The Sh*tty Barn, a live music venue established in 2010 in Spring Green, often draws snickers because of its name. It sometimes appears with an asterisk in its name, even on its own website.
Meanwhile, Ting plans to open Pho King Good at 600 Williamson St. within the next two months. The location is where the 35-year-old Chinese noodle restaurant Wah Kee was until late July, when its owner retired after 32 years at that location.
The interior is being remodeled, Ting said. The menu includes a dozen types of pho and many other soups, salads, appetizers, rice dishes, noodle dishes, Vietnamese crispy rice crepes, chicken congee, desserts and bubble tea.
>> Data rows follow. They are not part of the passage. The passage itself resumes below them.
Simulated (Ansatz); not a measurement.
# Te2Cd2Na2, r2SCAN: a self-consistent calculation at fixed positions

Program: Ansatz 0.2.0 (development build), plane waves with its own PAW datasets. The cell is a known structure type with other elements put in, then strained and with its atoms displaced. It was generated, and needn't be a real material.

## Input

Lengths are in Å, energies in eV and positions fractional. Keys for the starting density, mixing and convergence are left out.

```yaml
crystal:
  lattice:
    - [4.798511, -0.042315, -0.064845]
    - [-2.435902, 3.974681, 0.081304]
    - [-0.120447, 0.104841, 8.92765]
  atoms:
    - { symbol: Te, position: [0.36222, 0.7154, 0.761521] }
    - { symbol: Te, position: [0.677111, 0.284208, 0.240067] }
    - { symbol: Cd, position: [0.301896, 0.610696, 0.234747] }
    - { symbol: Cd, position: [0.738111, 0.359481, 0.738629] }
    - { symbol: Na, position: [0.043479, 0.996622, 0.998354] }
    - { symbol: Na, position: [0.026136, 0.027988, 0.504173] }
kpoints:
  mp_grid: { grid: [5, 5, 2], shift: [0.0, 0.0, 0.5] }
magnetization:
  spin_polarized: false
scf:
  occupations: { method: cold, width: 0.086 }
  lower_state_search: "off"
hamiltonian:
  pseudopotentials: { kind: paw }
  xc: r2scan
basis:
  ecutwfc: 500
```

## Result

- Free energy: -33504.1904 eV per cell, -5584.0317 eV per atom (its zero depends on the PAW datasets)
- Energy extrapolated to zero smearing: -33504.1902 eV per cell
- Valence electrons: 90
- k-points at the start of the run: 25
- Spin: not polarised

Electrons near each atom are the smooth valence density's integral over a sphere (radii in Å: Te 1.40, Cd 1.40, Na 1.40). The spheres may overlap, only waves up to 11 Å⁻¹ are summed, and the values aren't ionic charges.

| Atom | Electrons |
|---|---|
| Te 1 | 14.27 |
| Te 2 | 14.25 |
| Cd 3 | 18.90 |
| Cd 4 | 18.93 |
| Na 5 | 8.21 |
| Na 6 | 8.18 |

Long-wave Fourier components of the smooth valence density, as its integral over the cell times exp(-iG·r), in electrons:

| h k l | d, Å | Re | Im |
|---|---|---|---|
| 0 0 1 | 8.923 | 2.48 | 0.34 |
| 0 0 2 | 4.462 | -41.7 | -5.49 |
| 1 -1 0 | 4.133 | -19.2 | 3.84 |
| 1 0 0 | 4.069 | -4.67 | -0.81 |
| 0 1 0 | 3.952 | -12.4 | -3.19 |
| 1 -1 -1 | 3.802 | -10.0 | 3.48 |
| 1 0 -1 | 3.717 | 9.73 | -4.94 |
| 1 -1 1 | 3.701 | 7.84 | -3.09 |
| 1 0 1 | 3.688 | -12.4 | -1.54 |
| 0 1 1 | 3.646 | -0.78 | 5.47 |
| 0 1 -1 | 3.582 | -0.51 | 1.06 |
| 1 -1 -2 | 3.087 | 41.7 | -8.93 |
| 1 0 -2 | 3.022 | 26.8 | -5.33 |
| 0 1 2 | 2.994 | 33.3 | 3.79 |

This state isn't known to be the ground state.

Ting, 50, who is from Fujian Province in China, came to the United States 25 years ago. He owned restaurants in New York and Ohio before coming to Madison five years ago “for business.”
“Every restaurant he owned was very, very busy,” Shuai said.
Ting bought the second-floor State Street restaurant Soga Shabu Shabu in 2015 from its original owners, and moved it across the street two years later. He sold Soga last year and in February it reopened as Taste of Sichuan.
Ting, who lives on the West Side, spent the past year getting his new Chinese restaurant, Szechuan Garden, open at 6654 Mineral Point Road, in what used to be Dahmen’s Pizza Place. The space in Clock Tower Court was formerly a Hooters restaurant and bar.
As for Pho King Good, Ting and Shuai insist the name was innocent.
“He wants the restaurant name to mean ‘We are the King who are good at making noodles,’ “ Shuai said for Ting.